Could you recommend a specific brand of tea or a specific product I could order online? There are not many options for Matcha in Spanish supermarkets.
I drink Green tea everyday, but it is a cheap Chinese kind. Loose tea leaves produced in China. I buy it at Chinese shops. There is a range of qualities. They do not sell Japanese tea, which is think must be more expensive and maybe sold in smaller amounts.
Do you buy the teapots online and they are sent to you from Japan?
I guess you're drinking gunpowder tea.
Thing with green tea is that it absorbs pesticides and metals very easily, so you've to be careful with what you drink.

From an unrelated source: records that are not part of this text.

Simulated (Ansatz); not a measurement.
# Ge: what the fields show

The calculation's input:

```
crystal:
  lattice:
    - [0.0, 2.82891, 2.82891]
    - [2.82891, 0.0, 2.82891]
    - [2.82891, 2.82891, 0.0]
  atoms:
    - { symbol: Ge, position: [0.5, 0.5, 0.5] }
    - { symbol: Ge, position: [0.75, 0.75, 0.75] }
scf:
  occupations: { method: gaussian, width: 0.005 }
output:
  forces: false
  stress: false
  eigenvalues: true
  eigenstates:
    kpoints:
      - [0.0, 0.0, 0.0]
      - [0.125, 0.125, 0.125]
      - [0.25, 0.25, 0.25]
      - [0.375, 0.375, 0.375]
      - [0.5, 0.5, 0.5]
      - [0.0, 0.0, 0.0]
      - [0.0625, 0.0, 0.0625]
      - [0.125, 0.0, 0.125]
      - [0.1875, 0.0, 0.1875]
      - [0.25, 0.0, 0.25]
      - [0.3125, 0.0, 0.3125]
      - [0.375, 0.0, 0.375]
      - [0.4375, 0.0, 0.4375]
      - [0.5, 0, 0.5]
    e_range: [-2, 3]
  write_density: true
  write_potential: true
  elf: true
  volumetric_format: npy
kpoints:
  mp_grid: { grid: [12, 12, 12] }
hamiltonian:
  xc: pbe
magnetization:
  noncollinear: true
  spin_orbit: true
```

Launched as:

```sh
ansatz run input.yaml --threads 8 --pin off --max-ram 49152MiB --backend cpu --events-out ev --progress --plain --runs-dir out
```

First of all, Japanese green tea is a completely different thing from Western tea. It is drunk in small 70 ml cups, contrary to Western 250 ml/300 ml mugs. It's everything about concentrated flavors and properties.
There is a wide lot of varieties, a world similar to wine and as with wine, plagued with speculation.
There are three main types:
- Sencha. The most popular, affordable and best introductory step. 100% grown under the sun.
- Kabusecha. My favorite. Half shaded grown.
- Gyokuro. Most expensive one. Grown in full shadow.
Expect a new flavor rather than the one we occidentals are used to, independently of being used to Chinese or Indian tea.
Seaweed, umami, milkyness, freshness... That's what you will find with Japanese tea.
Then there is the Matcha, which I've never tried so I can't say a word about it.
Where you brew it plays a crucial role on what you're going to get in your cup.
A full clay tiny teapot is my recommendation. Stay away from stainless steel filters and go for clay ones. Tiny teapots allow leaves to unfold and have enough room to spread their flavor and benefits without the constriction found in teabags or ball filters (stay clear from those). Also, a tiny teapot will let almost no room for air inside there, granting a stable hot temperature along the whole brewing. Tokoname clay is also said to react to tea and give it a rounder and more mellow flavor. All my teapots are from there.
Punto De Te is a Spanish tea shop with a decent catalogue of Japanese tea, they're based in Madrid and serve online orders.
For a nice teapot you will enjoy and appreciate for a lifetime I'd recommend you get
this one. Is an investment you'll celebrate having done if you become an usual to Japanese tea. One of the cheapest options but a really really good one. 100% handmade.
Another good thing about this type of tea is that you can reinfuse the same leaves several times, so is not that costly as one could think at first.
Well, I think Ive covered the main aspects and, it is weird that we both being Spanish have shared all this in English... LOL.
Un fuerte abrazo, Juan. Espero haberte ayudado y te animo a que le des una oportunidad a esta maravilla de bebida.